Monday, August 6, 2007

Painting competition? No, thanks.

(Hindustan Times, 28 April 1983)

That is what I said to myself last year when I saw my son in tears, having failed to locate me for quite some time after the competition. So, when the announcement of the international painting competition was made recently, I kept it away from my son. But the news did not fail to hit the headlines of his school bulletin board, and he came home blushing with enthusiasm at the prospect of participation. I was not totally unprepared for such a contingency.

"I shall take you to the Gandhi picture, instead." I suggested to him. He refused flatly. "All right, I shall buy you ice-cream, your cough nothwithsanding. How do you like that" I asked him switching over to his favourite eatables. It did not sell either. "Well, I am prepared to revive the subscription to Champak, Tinkle, and other magazines' (I had stopped them pending his annual examination). But that too did not click. Finally, after making a few more offers, warranting greater financial outlay, I gave in - as usual.

Since my parental prestige would be at stake at such an abject surrender, I had stipulated two conditions and sought agreement of both of them (yes, the younger son had also got interested in it by then): that I won't buy them anything to eat whatsoever, on the way: and they would have to manage the show with their incomplete sets of colour boxes.

The arrangement at the competition was that the participating children were taken to an enclosure where parents had no access.

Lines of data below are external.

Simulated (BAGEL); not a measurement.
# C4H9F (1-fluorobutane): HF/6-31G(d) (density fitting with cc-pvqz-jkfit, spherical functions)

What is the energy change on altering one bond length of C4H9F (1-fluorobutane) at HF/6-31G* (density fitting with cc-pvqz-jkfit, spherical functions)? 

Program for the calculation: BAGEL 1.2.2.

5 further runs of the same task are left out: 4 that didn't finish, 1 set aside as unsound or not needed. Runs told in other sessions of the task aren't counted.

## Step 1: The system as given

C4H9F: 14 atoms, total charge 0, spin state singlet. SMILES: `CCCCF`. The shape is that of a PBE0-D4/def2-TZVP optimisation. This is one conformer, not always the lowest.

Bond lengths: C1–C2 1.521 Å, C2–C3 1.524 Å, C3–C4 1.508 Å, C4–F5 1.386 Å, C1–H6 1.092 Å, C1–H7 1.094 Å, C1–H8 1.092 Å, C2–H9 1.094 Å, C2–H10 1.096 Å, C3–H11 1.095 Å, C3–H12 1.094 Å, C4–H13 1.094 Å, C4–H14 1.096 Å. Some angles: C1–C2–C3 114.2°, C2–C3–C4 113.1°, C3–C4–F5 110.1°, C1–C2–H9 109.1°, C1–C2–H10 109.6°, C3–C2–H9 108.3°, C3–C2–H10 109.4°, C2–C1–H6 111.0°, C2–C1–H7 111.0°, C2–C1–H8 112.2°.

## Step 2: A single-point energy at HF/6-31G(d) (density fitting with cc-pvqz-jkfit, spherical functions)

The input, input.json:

So, having let loose my sons into the areana, my next worry to locate them and keep a constant watch over them (so that I did not reeat last year's tearful performance). After fifteen minutes of frantic search, during which period all the hitherto reported kidnappings and other related incidents converged upon my mind, I spotted them. I said to myself that along with the On the Spot Painting Competition for the children, the organizers should have held a 'Spot Your Child' competition for the parents.

Soon the competition was in full swing. Secret messages in Hindi, Punjabi, Bengali, Tamil and even French were being passed on to children by parents from outside the fence. "Madhabi, draw the kite small the boy big, and not vice versa.', said one mother. 'Sonu, if you want you can draw a jhoola, a see-saw and other things in the park,' suggested a sophisticated lady seeing her son draw a lifeless park. "Paint the sky blue, Unni, not yellow" said another.

At the end of the function, I took safe custody of my children and headed towards home - my sons merrily licking ice-cream and I carrying their next-in-line eatables, in one hand and, in the other, the new colour boxes, card board that I had bought for them earlier outside the venue of the competition. As we walked, my elder elder son said, "Papa, thank you for all these and for promising to revive the subscription. As for the Gandhi film, please don't bother Papa, our school is arranging the show for all of us."

An old Malayalam saying came to my mind: "Eaittu edukkan pol, eraitta pettu" (the lady who went to terminate her pregnancy, returned with twins).